So we need to detect when we need to forward, it shall only forward if:

Only if we’re writing to one register:
- EX/MEM.RegWrite, MEM/WB.RegWrite
And, if Rd for the instruction isn’t $zero:
- EX/MEM.RegisterRd != 0, MEM/WB.RegisterRd != 0

The hardware would be:

We can write up some conditions:

EX Hazard

If(EX/MEM.RegWrite and (EX/MEM.RegisterRd != 0)
  and(EX/MEM.RegisterRd = ID/EX.RegisterRs))

→ ForwardA = 10

If(EX/MEM.RegWrite and (EX/MEM.RegisterRd != 0)
  and(EX/MEM.RegisterRd = ID/EX.RegisterRt))

→ ForwardB = 10

MEM Hazard

If(MEM/WB.RegWrite and (MEM/WB.RegisterRd != 0)
  and(MEM/WB.RegisterRd = ID/EX.RegisterRs))

→ ForwardA = 01

If(MEM/WB.RegWrite and (MEM/WB.RegisterRd != 0)
  and(MEM/WB.RegisterRd = ID/EX.RegisterRt))

→ ForwardB = 01

But there is another case we haven’t talked about yet, that doesn’t get solved with this solution, the double data hazard.

If we have the following MIPS:

add $1, $2, $3
add $1, $1, $3
add $1, $1, $4

Here we have two hazards, both will occur, but we want to use the latest result.

Therefore, we need to update our conditions for MEM hazards: Only forward from MEM if no EX hazards!

MEM Hazard

If(MEM/WB.RegWrite and (MEM/WB.RegisterRd != 0)
  and not(EX/MEM.RegWrite and (EX/MEM.RegisterRd != 0)
      and(EX/MEM.RegisterRd = ID/EX.Register.Rs))
  and(MEM/WB.RegisterRd = ID/EX.RegisterRs))

→ ForwardA = 01

If(MEM/WB.RegWrite and (MEM/WB.RegisterRd != 0)
  and not(EX/MEM.RegWrite and (EX/MEM.RegisterRd != 0)
      and(EX/MEM.RegisterRd = ID/EX.Register.Rt))
  and(MEM/WB.RegisterRd = ID/EX.RegisterRt))

→ ForwardB = 01

Therefore, the final implementation would be:

Load-use data hazards

As we discussed in the last part when we have:

lw $2, 20($1)
and $4, $2, $5

We either need to stall one whole clock cycle, or, place an uncorrelated instruction in between. So we need a way to detect this:

Check if the “using” instruction is present in the ID stage.
The ALU operand register number in the ID stage is from:
- IF/ID.RegisterRs or IF/ID.RegisterRt.

We have a load-use hazard if:

ID/EX.MemRead and
((ID/EX.RegisterRd = IF/ID.RegisterRs) or
 (ID/EX.RegisterRd = IF/ID.RegisterRt))

If true, stall the pipeline.

Stalling essentially means we input a NOP instruction instead. So the operations bits in the ID/EX register becomes all 0 (NOP).

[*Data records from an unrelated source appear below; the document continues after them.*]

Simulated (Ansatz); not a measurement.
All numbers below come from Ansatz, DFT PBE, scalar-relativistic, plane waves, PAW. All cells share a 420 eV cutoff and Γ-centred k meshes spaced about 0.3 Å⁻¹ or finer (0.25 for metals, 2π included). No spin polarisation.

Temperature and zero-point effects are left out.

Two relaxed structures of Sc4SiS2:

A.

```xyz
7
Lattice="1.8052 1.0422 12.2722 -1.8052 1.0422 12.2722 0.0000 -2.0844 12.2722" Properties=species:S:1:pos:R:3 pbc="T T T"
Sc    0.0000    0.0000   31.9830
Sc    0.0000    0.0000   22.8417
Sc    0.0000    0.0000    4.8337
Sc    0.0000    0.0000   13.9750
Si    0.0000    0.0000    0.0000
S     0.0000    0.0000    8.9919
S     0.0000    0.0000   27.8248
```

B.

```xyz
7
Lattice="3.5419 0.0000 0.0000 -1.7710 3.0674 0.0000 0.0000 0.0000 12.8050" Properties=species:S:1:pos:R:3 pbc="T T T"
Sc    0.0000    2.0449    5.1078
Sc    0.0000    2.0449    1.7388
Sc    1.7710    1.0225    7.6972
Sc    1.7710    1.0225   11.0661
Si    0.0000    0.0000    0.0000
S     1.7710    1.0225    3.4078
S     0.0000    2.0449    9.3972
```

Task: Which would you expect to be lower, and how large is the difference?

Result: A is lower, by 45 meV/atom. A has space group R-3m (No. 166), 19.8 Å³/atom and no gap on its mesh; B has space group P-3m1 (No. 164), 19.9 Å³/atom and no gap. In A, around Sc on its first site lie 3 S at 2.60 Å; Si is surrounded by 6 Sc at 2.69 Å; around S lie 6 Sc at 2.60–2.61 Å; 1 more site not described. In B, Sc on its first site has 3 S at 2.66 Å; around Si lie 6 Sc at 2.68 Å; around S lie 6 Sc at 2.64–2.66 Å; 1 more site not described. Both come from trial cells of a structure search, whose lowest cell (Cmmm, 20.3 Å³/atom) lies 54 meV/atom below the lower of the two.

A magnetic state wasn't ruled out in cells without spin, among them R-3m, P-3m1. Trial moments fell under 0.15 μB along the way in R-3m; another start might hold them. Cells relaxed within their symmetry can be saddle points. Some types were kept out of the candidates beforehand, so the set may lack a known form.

We also stop the incrementation of PC (and the IF/ID register).

Jump conflicts

Remember that conditional jump instructions evaluates in the EX stage.

Which means it takes three cycles for a conditional jump instruction to get determined where the next instruction is.

Which means our performance for jumps are, three cycles.

Let’s cover some strategies for jump instructions.

Delay jumping

This stragety makes use of these stall cycles, so we always execute the next instruction after the jump. This instruction is called the “delayed slot”.

We fill this slot with either a “productive” instruction, if we can not do that, we fill it with a NOP.

Exceptions and Interrupts

Exceptions and interrupts are crucial concepts for a processor.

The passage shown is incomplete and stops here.